A 19-year-old quadriplegic from Missouri could be charged as early as Monday with using an Internet chat room to make threats against a Massachusetts school.

Authorities describe the threats as "Columbine-like," to hurt students and teachers at the Hawthorne Brook Middle School in Townsend.

Massachusetts Attorney General Tom Reilly told CBS This Morning Senior Correspondent Hattie Kauffman that the paralyzed teen made the threats in recent days through an America Online chat group, which dozens of eighth-graders from the school frequented.

"It was pretty badit started with just child pornography but took a very ugly turn the last week with explicit threats of physical harm to children and school administrators," Reilly said. "It was terrifying and points out the danger of this type of cyber-terrorism that the psychological damage that it did to parents and children to, and to an entire community and the terrible distraction of a school."

Reilly said it has left students, parents and teachers at the school shaken. The threats included a list of teachers and students to be targeted.

The suspect, whom authorities refused to name because he had not been charged as of Sunday, had been communicating with students since September using the chat group and several different aliases, Reilly said. The students gained access to the chat group from their homes.

Believing the older teen was a peer, the Townsend students included him in their conversations, revealing information about their town, their school and themselves, Reilly said.

But when the 19-year-old allegedly directed some students to Web sites that contained child pornography, some frightened children told their parents, who then called police.

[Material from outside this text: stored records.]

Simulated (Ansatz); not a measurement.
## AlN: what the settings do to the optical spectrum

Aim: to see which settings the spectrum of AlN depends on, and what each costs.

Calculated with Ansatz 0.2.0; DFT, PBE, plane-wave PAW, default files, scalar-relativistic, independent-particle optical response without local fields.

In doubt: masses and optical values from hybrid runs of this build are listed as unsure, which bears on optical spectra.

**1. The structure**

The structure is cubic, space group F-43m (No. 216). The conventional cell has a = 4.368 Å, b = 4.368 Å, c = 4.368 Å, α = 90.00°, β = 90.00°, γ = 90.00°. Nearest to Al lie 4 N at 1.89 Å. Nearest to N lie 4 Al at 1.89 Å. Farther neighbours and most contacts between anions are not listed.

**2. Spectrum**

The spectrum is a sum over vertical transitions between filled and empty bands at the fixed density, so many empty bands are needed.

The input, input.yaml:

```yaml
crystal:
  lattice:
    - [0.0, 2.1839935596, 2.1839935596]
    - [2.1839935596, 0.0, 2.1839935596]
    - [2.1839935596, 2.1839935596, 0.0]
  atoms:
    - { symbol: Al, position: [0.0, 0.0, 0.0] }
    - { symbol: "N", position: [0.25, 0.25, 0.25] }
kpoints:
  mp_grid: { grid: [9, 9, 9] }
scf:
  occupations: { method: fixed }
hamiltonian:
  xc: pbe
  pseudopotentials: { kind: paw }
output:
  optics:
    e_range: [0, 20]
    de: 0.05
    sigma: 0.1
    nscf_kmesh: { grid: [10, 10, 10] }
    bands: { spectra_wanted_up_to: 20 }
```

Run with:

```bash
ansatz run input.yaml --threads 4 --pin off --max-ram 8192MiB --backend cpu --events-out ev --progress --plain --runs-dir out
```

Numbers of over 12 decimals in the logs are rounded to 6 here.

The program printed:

On Thursday, school officials notified the parents of Hawthorne Brook Middle School's 650 students about the threats and held an assembly to calm students' fears. Bomb-sniffing dogs were brought into the building, and students' bags and backpacks were searched.

On Friday, authorities from Massachusetts and Missouri converged on the suspect's home, where he lives with his parents. It wasn't immediately clear how the 19-year-old, who was paralyzed from the neck down during a car crash in high school, used a computer.

After police confiscated the teen's computer equipment, he admitted to communicating with the students.

"This was no prank at all. It was very serious business," Reilly explained. "We had no idea whether or not this was realthere was never real danger of physical danger, but we didn't know that and the parents or school authorities didn't know that. We need some better laws and protection for kids and schools and parents in these situations."

"The message is be careful," Reilly said. "It's an incredible tool, the Internet. We want them to use it but be careful. When something inappropriate happens, and this really got out of control, tell your parnts. This was kids working with their parents and working with adults. As a result, we were able to jump on it and get it over with pretty quickly."

It's still unclear whether the suspect will be prosecuted in Massachusetts or Missouri.